In 2016, EAA hosted a reunion of Pearl Harbor survivors. This event was held to commemorate the 75th anniversary of the attack on the Hawaiian military installation. It was while working to plan this event that I first met Wisconsin native Clyde Stephenson. Clyde was a Marine, or shall I say “is still a Marine.”

He set up a meeting with me over at the terminal building on the field. When I arrived, there was a wheelchair sitting in the room but he was sitting in an office chair. As we prepared to leave the room, I asked if he needed help to his chair. He stood up with a proud and perfect posture and said, “That is not my chair.”

As we began to discuss the plans for the day, I asked him if he could tell me what it was like at Pearl Harbor.

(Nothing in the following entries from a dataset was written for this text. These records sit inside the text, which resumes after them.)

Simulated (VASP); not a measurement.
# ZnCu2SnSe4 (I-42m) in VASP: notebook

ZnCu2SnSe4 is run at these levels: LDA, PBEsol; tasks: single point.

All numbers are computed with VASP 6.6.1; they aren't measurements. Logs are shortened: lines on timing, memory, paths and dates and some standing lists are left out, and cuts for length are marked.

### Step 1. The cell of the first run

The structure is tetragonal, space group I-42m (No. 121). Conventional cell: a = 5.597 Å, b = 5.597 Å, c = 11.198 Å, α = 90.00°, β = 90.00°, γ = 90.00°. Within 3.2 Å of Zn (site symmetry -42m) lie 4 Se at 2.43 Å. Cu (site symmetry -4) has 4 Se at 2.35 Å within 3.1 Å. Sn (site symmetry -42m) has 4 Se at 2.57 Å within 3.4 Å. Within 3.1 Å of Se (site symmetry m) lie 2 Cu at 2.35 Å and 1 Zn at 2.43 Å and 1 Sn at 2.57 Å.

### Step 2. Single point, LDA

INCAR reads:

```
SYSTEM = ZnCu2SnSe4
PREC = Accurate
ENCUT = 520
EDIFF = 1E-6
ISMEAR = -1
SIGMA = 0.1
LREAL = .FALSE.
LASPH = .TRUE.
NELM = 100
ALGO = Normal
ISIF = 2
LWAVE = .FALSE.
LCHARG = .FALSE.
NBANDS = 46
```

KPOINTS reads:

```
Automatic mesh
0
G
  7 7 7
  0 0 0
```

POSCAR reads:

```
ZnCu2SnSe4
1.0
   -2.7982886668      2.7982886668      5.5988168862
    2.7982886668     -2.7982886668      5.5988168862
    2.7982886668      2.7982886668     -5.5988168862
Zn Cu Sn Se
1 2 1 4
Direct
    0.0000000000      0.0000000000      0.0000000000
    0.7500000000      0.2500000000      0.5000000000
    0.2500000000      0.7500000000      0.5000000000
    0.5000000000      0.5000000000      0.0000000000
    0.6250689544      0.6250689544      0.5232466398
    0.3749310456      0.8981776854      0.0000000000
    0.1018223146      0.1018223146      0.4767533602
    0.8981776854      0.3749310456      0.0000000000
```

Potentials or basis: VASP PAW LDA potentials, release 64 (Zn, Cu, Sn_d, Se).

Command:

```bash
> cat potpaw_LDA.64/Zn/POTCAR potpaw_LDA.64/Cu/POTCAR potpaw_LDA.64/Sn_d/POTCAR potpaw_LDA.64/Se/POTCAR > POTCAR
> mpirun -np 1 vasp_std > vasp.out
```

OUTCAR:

“Well, I was assigned to the USS California,” he said. “That morning we were set up at a target range firing machine guns.” Clyde told me that he had gone into his tent to get something and when he came out he could hear airplanes. He looked up and spotted several Japanese airplanes. They fired on the low-flying aircraft as they flew by his encampment.

“We were the first shots fired back at the attackers,” Clyde told me. Officially his group was credited with four aircraft destroyed.

Clyde later received a piece of the deck of the USS California, which was replaced when the repairs from the Pearl Harbor attack took place. He would go on to serve in major battles across the Pacific, including the Battle of Peleliu, before coming home to his wife, Elayne.

Last week Clyde died at the age of 99. He had been a great supporter of any World War II programming EAA created. He and his family saw it fit that his piece of the USS California be brought to the Eagle Hangar of the EAA Aviation Museum for permanent display, where it is now. I am thankful for my time with Clyde, and thankful that people like him existed to preserve our way of life.